Personally I see free-marketeers appropriation of “anarchy” to be the most problematic. Libertarian I make a point of associating as left or right, never libertarian on it’s own. It’s really not a term that gets used that often though.

Well, I think maybe that’s true objectively, but it seems like choosing “Libertarian” has allowed them to obscure their real beliefs. Anarchocapitalism at least tells you exactly what they are, and anyone who knows anything about anarchism will see that and know it’s a prima facia absurd belief.

Also, I don’t like the “left/right libertarian” typology because I believe left/right to be a less useful, it not outright destructive lens to view political ideologies. If it wasn’t for the fact most people’s entire concept of political ideology is based around a left/right dichotomy, I would purge any mention of it from my vocabulary. It’s an inaccurate, obsolete, misleading typology that favors the existing power political power structure.

That’s fair.  I suppose more depth should be gone to in the reason I use the phrasings that I do.  Right/left I use as meanings purely the economic stance.

Right wing I use to refer to a fully capitalist/privatised/corporation based economy with an acceptance of property and the only perceived proper functioning of a business is hierarchal, with owners, CEOs, managers and so on.  With money used as a function of exploitation for profit.

Left wing I use to refer to an economic system with fully collectivised means of production, where there is no notion of private property.  Where hierarchal positions as exist are democratically selected, or selected by lot, and have a fixed term and the capacity for recall and where pay is based on labour value.

Through the middle of these two extremes you have varying levels of what should and shouldn’t be privatised (for example expecting public healthcare and education, but all other services privatised) along with different means through which these are provided (namely the format through which democratic control takes place, whether people are directly democratically involved or they elect representatives to make the decisions for them).

I completely agree with you that left versus right wing in terms of it’s original meaning, the radicals versus the conservatives, is bunk in modern political discourse.  I don’t think that means we shouldn’t use them at all, but I think we should be working to reinforce a clearer distinction of how those terms should be used.

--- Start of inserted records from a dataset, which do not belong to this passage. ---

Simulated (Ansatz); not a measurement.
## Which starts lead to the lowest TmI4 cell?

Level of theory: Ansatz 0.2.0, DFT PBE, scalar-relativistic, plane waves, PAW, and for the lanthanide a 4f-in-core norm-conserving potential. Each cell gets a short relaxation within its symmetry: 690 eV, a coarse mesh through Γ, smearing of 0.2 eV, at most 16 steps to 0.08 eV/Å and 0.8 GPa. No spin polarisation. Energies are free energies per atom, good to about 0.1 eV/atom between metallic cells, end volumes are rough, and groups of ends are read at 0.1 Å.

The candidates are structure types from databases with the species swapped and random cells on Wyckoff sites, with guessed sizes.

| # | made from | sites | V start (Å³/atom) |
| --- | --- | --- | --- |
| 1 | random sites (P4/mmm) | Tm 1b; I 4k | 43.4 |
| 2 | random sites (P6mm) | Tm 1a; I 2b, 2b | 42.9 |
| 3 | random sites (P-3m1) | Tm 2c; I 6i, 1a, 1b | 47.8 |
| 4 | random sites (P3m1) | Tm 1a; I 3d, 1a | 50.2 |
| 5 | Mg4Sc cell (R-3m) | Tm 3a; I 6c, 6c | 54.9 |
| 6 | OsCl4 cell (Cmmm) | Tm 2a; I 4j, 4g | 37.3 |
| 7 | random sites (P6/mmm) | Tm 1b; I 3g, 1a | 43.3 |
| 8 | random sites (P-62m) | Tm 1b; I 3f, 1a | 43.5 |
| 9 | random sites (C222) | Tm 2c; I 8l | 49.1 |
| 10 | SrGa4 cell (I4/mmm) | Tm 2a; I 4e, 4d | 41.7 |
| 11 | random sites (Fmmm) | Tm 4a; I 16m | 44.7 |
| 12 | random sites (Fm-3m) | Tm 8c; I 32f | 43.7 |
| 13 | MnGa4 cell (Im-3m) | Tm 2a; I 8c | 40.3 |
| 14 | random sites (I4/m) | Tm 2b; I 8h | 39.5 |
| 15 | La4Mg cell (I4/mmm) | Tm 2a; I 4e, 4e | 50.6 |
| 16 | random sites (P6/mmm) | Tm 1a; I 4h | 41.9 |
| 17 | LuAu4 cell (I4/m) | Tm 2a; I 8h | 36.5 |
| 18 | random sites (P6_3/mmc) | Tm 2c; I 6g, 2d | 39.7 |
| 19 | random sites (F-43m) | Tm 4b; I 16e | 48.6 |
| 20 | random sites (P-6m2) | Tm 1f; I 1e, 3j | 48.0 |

The reason that I prefer to use libertarian to refer to the stance on statism (where libertarian refers to a no-state, or completely devolved power within the state, society) is because I find it most useful to use anarchism solely to refer to left-libertarians.  It follows from the etymology of the word (without ruler, whereby any capitalist that thinks a boss is not equatable to a ruler is lying to themselves) and also follows from the history of the use of the word (Proudhon, to Kropotkin, to the first international and all that).  ”Anarcho-capitalists”, especially those that term themselves simply anarchists, are just hitching a ride on the “down with the state, yeah!” band wagon to try and gain themselves credibility amongst other people with an anti-state stance, whilst their vision of a post-state society is completely at odds.  Voluntaryists are, to a tee, either lying to themselves or lying to others.

The way I envisage the political spectrum would probably be a three dimensional space.  The north/south axis would represent libertarian versus authoritarian values, east/west axis would represent economic “left versus right” values, up/down axis would represent values of social liberty, along with a colour transition to represent the totality of the application of the ideology.

In this sense I take totality to mean the breadth of the application, so for example whether or not the ideology must be applied globally or if the ideology believes that it can co-exist with other ideologies for neighbouring societies.  This distinction of a more abstract form of totality than would be connected to totalitarianism/authoritarianism is important because it doesn’t carry the same instant negative connotations.  For example a totalist ideology within an authoritarian state would be completely different in terms of oppression compared to a totalist ideology within a libertarian society.

Of course if anyone actually got around to trying to plot something such as this it would end up a complete clusterfuck and be practically unreadable.  But that’s the vague basis for the way in which I use political terminology.  If any of that even made sense and wasn’t just general rambling.